View http://jasonevanish.com/2012/11/01/why-you-should-take-your-20s-seriously/
This is awesome advice for younger readers out there, but if I’m honest I think if I read it my senior year in college my naivety would have had me pass it off. I’m in my last hoorah of my 20s at 29 and I think back over the past decade and can’t help but think I could have been so much more targeted during that time. It’s not that I feel I’ve wasted time per se, and I believe I’ve been lead on the path I’m on for a reason, but there’s a part of me that can’t get over the fact that I didn’t utilize what I was given to a high enough degree.
I know for a fact that I didn’t take advantage of school, but I’m not alone in that. Just about everyone I’ve spoken to wishes they cold go back and ‘do’ school again. That’s basically just a change of mind though, school is better suited for a more mature mind that realizes the point of it all, not know-it-all youngin’s who just want to get out in the world and live life.
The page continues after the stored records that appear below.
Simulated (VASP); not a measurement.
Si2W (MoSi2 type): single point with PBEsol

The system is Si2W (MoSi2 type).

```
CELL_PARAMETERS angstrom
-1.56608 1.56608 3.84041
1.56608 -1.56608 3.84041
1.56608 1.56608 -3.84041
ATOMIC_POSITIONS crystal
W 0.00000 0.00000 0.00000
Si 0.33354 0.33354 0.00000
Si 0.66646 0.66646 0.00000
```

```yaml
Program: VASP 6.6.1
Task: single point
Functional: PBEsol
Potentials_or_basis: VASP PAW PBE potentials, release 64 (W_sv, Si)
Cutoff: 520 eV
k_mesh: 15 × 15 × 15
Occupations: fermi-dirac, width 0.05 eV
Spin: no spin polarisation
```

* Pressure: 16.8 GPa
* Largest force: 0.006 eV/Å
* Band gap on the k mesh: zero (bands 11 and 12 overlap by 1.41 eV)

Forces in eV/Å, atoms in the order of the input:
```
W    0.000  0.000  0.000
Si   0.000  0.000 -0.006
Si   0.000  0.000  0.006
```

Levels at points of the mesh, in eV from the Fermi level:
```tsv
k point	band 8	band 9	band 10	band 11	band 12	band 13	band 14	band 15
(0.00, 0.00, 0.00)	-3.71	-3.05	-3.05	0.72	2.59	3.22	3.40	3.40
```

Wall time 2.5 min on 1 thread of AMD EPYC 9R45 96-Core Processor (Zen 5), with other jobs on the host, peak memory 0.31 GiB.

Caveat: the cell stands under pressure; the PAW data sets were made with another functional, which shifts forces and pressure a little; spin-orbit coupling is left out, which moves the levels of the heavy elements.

It’s strange, but I’m convinced that you spend the entirety of your 20s still figuring out who you are. But I contrast that to time long ago and think about how life just seems to delay itself further as years go on. It’s hard for me to imagine that people in the 1940’s waited until their 30’s to settle down, get married, have kids, and all that. Modern culture teaches us to delay settling down as long as possible because so many of our elders wish they did more when they were young and “could afford it”. It might be too soon to tell, but I struggle to think about the negative byproducts of delaying a focused approach to life another 10 years.